I’m a 43 single woman who made some terrible mistakes with my student loans. I’ve kept them current but they have been in forbearance a lot and now the interest has more than doubled what I owed to the tune of almost $150K. I’ve been trying to do the income based payments the last few years but I’ve finally started making a decent income and that payment is getting way too high and I feel like it’s not even making a dent. I’ve also consolidated my loans once before in the past and they are now with Navient.
And as far as I know bankruptcy won’t help. It’s causing me a lot of stress. Do you have any advice on how I could possibly get some of this interest erased? Or what the best way to move forward is? Do I have any other options? I wish I could just start over but I know that is wishful thinking.
Sorry to hear about the stress. I’m assuming these are federal student loans because of the income based repayment plan.
Dealing with student loans in bankruptcy is possible but it is also very difficult to find a competent attorney who has experience with this. So many bankruptcy attorneys are still saying it’s not possible.
Just today I published Bankruptcy Court Wipes Away all the Accrued Interest on a Married Couple’s Student Loans by Richard Fossey. It specifically talks about a bankruptcy case that sounds similar to your situation.
We will have to wait for the appeal and see what the final court decision is.
As far as hunting for the lowest student loan payment available today without forging the wilderness of bankruptcy, try this online calculator.

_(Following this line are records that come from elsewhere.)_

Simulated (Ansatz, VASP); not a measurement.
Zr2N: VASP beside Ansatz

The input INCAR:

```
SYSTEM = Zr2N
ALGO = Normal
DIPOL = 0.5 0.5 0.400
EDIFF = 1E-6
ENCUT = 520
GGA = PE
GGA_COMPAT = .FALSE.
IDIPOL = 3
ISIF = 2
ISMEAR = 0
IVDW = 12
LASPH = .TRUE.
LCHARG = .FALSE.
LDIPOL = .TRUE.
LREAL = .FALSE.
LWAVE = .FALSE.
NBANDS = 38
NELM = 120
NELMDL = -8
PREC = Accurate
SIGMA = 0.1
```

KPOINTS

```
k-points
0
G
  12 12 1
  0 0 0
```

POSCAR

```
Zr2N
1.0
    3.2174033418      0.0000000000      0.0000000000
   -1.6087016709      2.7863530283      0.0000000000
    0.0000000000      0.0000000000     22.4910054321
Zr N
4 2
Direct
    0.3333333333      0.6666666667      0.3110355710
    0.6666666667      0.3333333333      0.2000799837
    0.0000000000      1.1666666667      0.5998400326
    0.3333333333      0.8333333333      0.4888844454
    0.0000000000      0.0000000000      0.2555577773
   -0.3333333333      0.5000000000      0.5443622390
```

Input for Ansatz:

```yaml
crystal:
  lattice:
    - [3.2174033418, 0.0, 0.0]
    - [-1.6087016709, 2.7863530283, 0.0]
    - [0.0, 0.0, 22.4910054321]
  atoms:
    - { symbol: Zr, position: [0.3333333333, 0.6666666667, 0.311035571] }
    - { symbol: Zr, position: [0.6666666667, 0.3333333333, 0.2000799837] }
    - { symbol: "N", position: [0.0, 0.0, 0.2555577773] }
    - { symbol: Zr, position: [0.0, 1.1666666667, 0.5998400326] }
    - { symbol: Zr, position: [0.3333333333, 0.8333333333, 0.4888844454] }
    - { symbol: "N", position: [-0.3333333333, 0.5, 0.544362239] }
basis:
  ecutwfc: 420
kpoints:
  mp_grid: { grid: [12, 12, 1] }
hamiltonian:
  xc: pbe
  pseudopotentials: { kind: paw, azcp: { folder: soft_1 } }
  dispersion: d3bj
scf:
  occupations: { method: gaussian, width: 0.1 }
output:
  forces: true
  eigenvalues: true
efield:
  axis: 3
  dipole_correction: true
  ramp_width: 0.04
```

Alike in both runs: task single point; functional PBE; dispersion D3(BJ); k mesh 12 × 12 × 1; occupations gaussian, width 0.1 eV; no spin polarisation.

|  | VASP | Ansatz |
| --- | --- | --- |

Besides the bankruptcy route or forgiveness through completing an income driven repayment plan, there is no standard process for eliminating interest in federal loans. However, it is an evolving area so keep an eye on future posts about this topic.
The big issue is forbearance. Interestingly, Navient was recently sued by the Consumer Financial Protection Bureau for not disclosing the impact of forbearance plans. See Navient Sued by CFPB for Failing All Student Loan Borrowers.
As the CFPB said:
“Steers struggling borrowers toward paying more than they have to on loans: When borrowers run into trouble repaying their federal student loans, they have a right under federal law to apply for repayment plans that allow for a lower monthly payment. But the Bureau believes that Navient steers many borrowers into forbearance, an option designed to let borrowers take a short break from making payments. But interest continues to add up during forbearance. Certain consumers with subsidized loans end up paying a heavy price because they could have potentially avoided those interest charges. From January 2010 to March 2015, the company added up to $4 billion in interest charges to the principal balances of borrowers who were enrolled in multiple, consecutive forbearances. The Bureau believes that a large portion of these charges could have been avoided had Navient followed the law.”
So we will just have to see what the results of that lawsuit against Navient generates, if anything.